Finn spent the majority of last week complaining that he hadn't been on a plane in 10 days and that his newly acquired frequent flier miles were already getting stale. In fact, he was so insistent that we immediately booked a ticket to Denver. Turns out, it just so happened to coincide with our friends Rob's & Aly's wedding in Vail. But just to show him who's boss, we didn't get him a seat and made him sit in our laps.
Not a smart move when your son is a Squirmasaurus, but given his track record we figured it was worth a shot.
Using baseball parlance (truthfully, the only kind of parlance other than drunk parlance in which I am familiar), Finn is batting around .750 on flights. There are some rough moments, but his slugging average is well over 1.000, since when he is good, he knocks it out of the park, routinely charming everyone on the plane. With his 5th flight in just over 15 months, we're starting to feel like we're pressing our luck.
At this point, we're familiar with the tools of the trade for flying with toddlers: snacks, toys, wrapped toys, wrapped snacks, toy snacks, wrapping paper without snacks or toys, Benadryl, vodka, Xanax... And that's just for us. However, with friends and family spread all over the country, we need to travel for reliable babysitting.
We were hesitant about getting on a plane so soon after Tick Tour, but with our friends Jen, Steve and little Wyatt Hooker offering a place to stay and some babysitting options for the wedding, it seemed like the thing to do. Look how happy they are to have us at the Hook Hotel!
What a smart decision it was. Not only did I get to meet my blogging mentor for the first time, he bought me lots of beer in exchange for stories of my Star Wars van while we sat in the corner stroking each others' needy egos. Add in all of our other great friends, their ever-expanding brood, and the idyllic setting of Vail, Colorado and you have a recipe for an extremely (hazy) memorable weekend.

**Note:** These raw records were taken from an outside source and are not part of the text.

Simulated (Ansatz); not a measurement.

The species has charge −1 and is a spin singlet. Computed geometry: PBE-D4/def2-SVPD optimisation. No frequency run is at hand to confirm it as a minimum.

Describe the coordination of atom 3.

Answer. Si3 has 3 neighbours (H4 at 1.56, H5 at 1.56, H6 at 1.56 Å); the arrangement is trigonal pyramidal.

Plus, Finn took the opportunity to expand on his three word vocabulary by spontaneously doubling it with "hi", "ouch" and "Holly" (according to Aunt Holly) all in one extremely productive pool session.
But now it's back to reality and reality = NO MORE TRAVEL. Sorry Peter Tomarken, but we're done pressing our luck.
Aside to the (good-natured) TSA guy in Denver who gave me a hard time for wearing my Yankees hat at DIA, forcing me to admit they were in second place on Monday morning: You're just lucky that I didn't come through security 5 hours later! Yeah, take that.